Tuesday, April 30, 2013

And some strangers will buy you mangoes!


Sometimes I find myself wondering, how did I get in the back of this police truck?
No really, how did this happen?
Not the paddywagon, mind you. The metal bench in the back of the Policía car that saved us from thumbing all the way down the 5-South. We didn’t feel particularly lucky after being dropped off in front of a corner store, pulpería, and stood up as if on a bad date. Most people are wonderful, and trustworthy, and sometimes, people forget that they were driving you to Zambrano and leave you at a hot, dusty corner listening to a borracho singing mariachi music.

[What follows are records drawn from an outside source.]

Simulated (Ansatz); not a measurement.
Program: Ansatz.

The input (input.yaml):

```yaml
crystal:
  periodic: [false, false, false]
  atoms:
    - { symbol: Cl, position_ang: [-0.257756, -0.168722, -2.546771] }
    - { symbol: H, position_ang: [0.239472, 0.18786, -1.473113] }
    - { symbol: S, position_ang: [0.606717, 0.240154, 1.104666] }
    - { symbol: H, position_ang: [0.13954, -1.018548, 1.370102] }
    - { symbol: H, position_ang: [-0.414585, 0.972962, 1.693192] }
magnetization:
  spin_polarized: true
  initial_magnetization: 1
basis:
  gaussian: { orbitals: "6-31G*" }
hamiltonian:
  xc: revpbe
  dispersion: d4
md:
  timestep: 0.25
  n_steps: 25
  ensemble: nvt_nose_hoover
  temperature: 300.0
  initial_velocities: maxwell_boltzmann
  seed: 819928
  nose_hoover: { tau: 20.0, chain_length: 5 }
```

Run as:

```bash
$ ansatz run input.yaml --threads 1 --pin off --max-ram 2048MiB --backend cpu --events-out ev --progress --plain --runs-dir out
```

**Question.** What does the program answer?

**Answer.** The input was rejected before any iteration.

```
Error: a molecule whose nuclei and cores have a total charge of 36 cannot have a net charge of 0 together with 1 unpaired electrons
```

For all the bad I’ve heard of the Honduran police – they are corrupt, they are corrupt, and hey, they are corrupt – at least they have a soft spot for pathetic looking gringos.

The cement truck.
But this was the end, the journey worth just as much as the destination (the lake that we never saw, because we were more interested in finding fried fish and relaxing and taking showers in the hot water at the hostel. I maxed out at three showers in two days.) Definitely more interesting was roaming around Peña Blanca getting cat-called and eating ice cream out of an old man’s push cart, and admiring giant banyan trees, and spitting semi-confident Spanish at some caballeros around the fire pit.

The fish.
The memory that is worth shelving is standing in the truck bed, watching the mountains pass, the sugar cane pass, cutting open a mango with a pocketknife and having sticky mango fingers for hours. Drinking real beer from the only known Honduran microbrewery, hammock hanging, foot after foot of miles in my shoes that finally gave me blisters. And smiles are passed around like water bottles: the Honduran road is an unsuspecting ally.

Six hours there, eight hours back – we hauled ourselves in at 3:30 yesterday covered in dust and sweat.

We went to Peña Blanca this weekend, and it was amazing.